Just In...World's Oldest Living Tree = Norway Spruce

johnstaci
16 years ago

STOCKHOLM (Reuters) - Scientists have found a cluster of spruces in the mountains in western Sweden which, at an age of 8,000 years, may be the world's oldest living trees.

The hardy Norway spruces were found perched high on a mountain side where they have remained safe from recent dangers such as logging, but exposed to the harsh weather conditions of the mountain range that separates Norway and Sweden.

Carbon dating of the trees carried out at a laboratory in Miami, Florida, showed the oldest of them first set root about 8,000 years ago, making it the world's oldest known living tree, Umea University Professor Leif Kullman said.

California's "Methuselah" tree, a Great Basin bristlecone pine, is often cited as the world's oldest living tree with a recorded age of between 4,500 and 5,000 years.

Two other spruces, also found in the course of climate change studies in the Swedish county of Dalarna, were shown to be 4,800 and 5,500 years old.

"These were the first woods that grew after the Ice Age," said Lars Hedlund, responsible for environmental surveys in the county of Dalarna and collaborator in climate studies there.

"That means that when you speak of climate change today, you can in these (trees) see pretty much every single climate change that has occurred."

Although a single tree trunk can become at most about 600 years old, the spruces had survived by pushing out another trunk as soon as the old one died, Professor Kullman said.

Rising temperatures in the area in recent years had allowed the spruces to grow rapidly, making them easier to find in the rugged terrain, he added.

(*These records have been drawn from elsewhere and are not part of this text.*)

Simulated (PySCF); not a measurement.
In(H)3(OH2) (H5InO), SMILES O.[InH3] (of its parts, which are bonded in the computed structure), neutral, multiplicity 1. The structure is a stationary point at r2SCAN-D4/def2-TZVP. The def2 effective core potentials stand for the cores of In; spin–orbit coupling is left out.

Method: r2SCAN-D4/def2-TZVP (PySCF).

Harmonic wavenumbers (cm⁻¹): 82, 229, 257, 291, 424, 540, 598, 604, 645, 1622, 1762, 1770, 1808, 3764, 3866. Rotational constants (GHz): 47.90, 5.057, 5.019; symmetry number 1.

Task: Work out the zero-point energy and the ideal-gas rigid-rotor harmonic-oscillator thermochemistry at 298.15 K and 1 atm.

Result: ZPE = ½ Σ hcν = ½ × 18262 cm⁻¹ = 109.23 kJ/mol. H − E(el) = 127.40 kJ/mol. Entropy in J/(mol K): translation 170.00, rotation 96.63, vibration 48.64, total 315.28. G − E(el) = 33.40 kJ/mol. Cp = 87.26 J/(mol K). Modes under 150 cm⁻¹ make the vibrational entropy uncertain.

"For quite some time they have endured as bushes maybe 1/2 meter tall," he said.

"But over the past few decades we have seen a much warmer climate, which has meant that they have popped up like mushrooms in the soil."

(Reporting by Niklas Pollard; Editing by Jon Boyle)

Here is a link that might be useful: World's Oldest Living Tree

Comments (8)

  • pineresin
    16 years ago

    Saw a post about this on a Danish tree forum by one of Denmark's top tree scientists, which was very dismissive about the reliability on the measurement.

    I'd not hold your breath about this ever getting established as a reliable record!

    Resin

  • spruceman
    16 years ago

    Well, there are all sorts of claims out there about long-lived trees. And all sorts of criteria for deciding what form there trees might grow in. There are reports of creosote bushes in the American West living for more than 10,000 years with the bush slowly growing outward from an original bush and forming a ring. One plant? One root system?

    Well, I will leave all this alone, except to say that for me an old tree should grow from one continuously growing trunk, preferably one trunk that puts on a complete growth ring each year around the entire trunk. If you get my drift, you know which trees this would disqualify.

    Anyway, all that aside, I am fascinated that Norway spruce is a contender now. As some of you know I have been shamelessly promoting Norway spruce in these forums ever since I joined a couple of years ago. And one of the several misconceptions about NS that have been promulgated in some popular but ridiculously wrong-headed publications is that the tree is inconveniently short-lived. In fact, NS is at least moderately long-lived, with a "norm" under very good conditions of 400 years or so.

    But now? Wow! Very interesting!

    --Spruce

  • pinetree30
    16 years ago

    Yeah, like resin I would hold my breath for a while. Apparently what they found was a Norway spruce clone, probably formed by layering, not by "pushing out" new trunks when older ones died. I have no idea what they carbon-dated, but if it was rotten old rootwood they may have trouble proving it was from the same tree as the living material.
    There is a certain zone of similarity between old trees in spruceman's sense, and clonal creations, which I have described in The Bristlecone Book. I won't repeat myself, but will let you read it there.

  • pineresin
    16 years ago

    Don't you mean you won't hold your breath?!? If you do, you'll die of asphyxiation long before it is proven . . .

    ;-)

  • pinetree30
    16 years ago

    Another point -- as a clone that has had material carbon-dated this spruce has to compete with Tasmania's kings holly which has been estimated at 43,600 y.o.

  • scotjute Z8
    16 years ago

    Was interested a couple of years ago to read that Scandinavian scientist have developed a system of tree-ring dating which was more accurate than C-14 dating which is subject to a couple of variables that are typically assumed to be constant. The dendrochronolgy was being used to date Viking ships. Now this batch of scientists is back to using C-14 method for dating, after previous articles spoke of its inaccuracies.

  • jaro_in_montreal
    16 years ago

    "as a clone that has had material carbon-dated this spruce has to compete with Tasmania's kings holly which has been estimated at 43,600 y.o.color>"

    Carbon dating depends on determining the abundance of the radioactive carbon-14 isotope, which has a half-life of 5,730 years.
    As a general rule, after 10 half-lives (57,300 years) there is nothing left.
    That 43,600 y estimate is rather close to the limit where useful information can be obtained.

    Incidentally, no clone (Swedish spruce or anything else) will give you any sort of carbon date result, since clones are *new* plants, and as such do not preserve C-14 accumulation & decay records from their parent plant....

  • pinetree30
    16 years ago

    Clones are "new plants"? The currently living portions of them are relatively young, but those portions trace back to much older components. Usually these old parts have rotted away and the estimates of the clone's age is based on its size and the supposed rate of growth at which it attained that size. In this spruce case, the news item does not state what material was carbon dated.